10. Drop Useless Columns
The column 'count' consisted entirely of the value '1' for every row in the data. Ain't nobody got time for that.
columns_to_drop = ["count"]
existing_cols_to_drop = [col for col in columns_to_drop if col in combined_df.columns]
if existing_cols_to_drop:
combined_df.drop(columns=existing_cols_to_drop, inplace=True)
print(f"Dropped columns: {existing_cols_to_drop}")
Dropped columns: ['count']
11. Create JSON Lookup File and Drop Descriptions
To reduce the download file size in Observable and start displaying data faster, this section creates a JSON lookup file with unique coded values and drops duplicative fields before generating the parquet file. The JSON file will be used to recreate data labels in Observable.
import json
# Define pairs of (Code Column, Description Column)
lookup_pairs = [
("accession_category_code", "accession_category"),
("agency_code", "agency"),
("agency_subelement_code", "agency_subelement"),
("appointment_type_code", "appointment_type"),
("bargaining_unit_code", "bargaining_unit"),
("consolidated_statistical_area_code", "consolidated_statistical_area"),
("core_based_statistical_area_code", "core_based_statistical_area"),
("duty_station_country_code", "duty_station_country"),
("duty_station_county_code", "duty_station_county"),
("duty_station_state_code", "duty_station_state"),
("education_level_code", "education_level"),
("flsa_category_code", "flsa_category"),
("locality_pay_area_code", "locality_pay_area"),
("occupational_category_code", "occupational_category"),
("occupational_group_code", "occupational_group"),
("occupational_series_code", "occupational_series"),
("pay_basis_code", "pay_basis"),
("pay_plan_code", "pay_plan"),
("position_occupied_code", "position_occupied"),
("step_or_rate_type_code", "step_or_rate_type"),
("supervisory_status_code", "supervisory_status"),
("tenure_code", "tenure"),
("work_schedule_code", "work_schedule")
]
lookup_dict = {}
for code_col, desc_col in lookup_pairs:
# Ensure both columns exist to avoid KeyErrors
if code_col in combined_df.columns and desc_col in combined_df.columns:
# Keep only rows where both the code and description exist
valid_pairs = combined_df[[code_col, desc_col]].dropna()

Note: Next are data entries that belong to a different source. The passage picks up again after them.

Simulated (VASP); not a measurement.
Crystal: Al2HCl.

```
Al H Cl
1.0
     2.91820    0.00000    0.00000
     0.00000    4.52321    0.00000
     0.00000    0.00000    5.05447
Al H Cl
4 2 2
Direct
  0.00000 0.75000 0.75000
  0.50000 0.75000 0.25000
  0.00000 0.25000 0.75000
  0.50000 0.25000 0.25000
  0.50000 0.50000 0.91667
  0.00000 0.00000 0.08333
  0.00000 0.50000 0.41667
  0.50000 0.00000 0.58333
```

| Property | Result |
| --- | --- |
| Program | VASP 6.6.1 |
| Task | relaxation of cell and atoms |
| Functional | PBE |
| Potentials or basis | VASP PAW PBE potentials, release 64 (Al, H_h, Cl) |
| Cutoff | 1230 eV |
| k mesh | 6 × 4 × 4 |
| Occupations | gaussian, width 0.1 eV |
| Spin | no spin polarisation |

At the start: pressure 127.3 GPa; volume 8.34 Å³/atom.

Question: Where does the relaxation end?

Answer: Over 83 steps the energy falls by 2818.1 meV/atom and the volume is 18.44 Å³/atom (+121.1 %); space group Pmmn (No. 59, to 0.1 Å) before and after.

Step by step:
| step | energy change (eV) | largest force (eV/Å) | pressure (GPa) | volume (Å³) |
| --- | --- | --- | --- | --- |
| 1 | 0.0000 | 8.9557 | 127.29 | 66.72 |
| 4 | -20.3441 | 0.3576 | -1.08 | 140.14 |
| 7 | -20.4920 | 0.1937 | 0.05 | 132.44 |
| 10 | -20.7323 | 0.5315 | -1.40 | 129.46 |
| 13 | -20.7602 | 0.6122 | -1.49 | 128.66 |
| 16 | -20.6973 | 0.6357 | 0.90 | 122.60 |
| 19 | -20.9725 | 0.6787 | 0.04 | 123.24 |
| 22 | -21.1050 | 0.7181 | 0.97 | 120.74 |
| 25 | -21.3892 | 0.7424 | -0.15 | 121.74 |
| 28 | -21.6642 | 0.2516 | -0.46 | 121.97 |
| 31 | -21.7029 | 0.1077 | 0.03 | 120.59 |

# Drop duplicates and convert to a dictionary mapping: { "Code": "Description" }
mapping = valid_pairs.drop_duplicates(subset=[code_col]).set_index(code_col)[desc_col].to_dict()
# Store in the master dictionary using the description column name as the category key
lookup_dict[desc_col] = mapping
# 1. Export the lookup dictionary to a JSON file for Observable
with open("xwalk.json", "w") as f:
json.dump(lookup_dict, f, indent=2)
print("Created xwalk.json!")
# 2. Drop description columns from the main DataFrame
cols_to_drop = [desc_col for _, desc_col in lookup_pairs if desc_col in combined_df.columns]
combined_df.drop(columns=cols_to_drop, inplace=True)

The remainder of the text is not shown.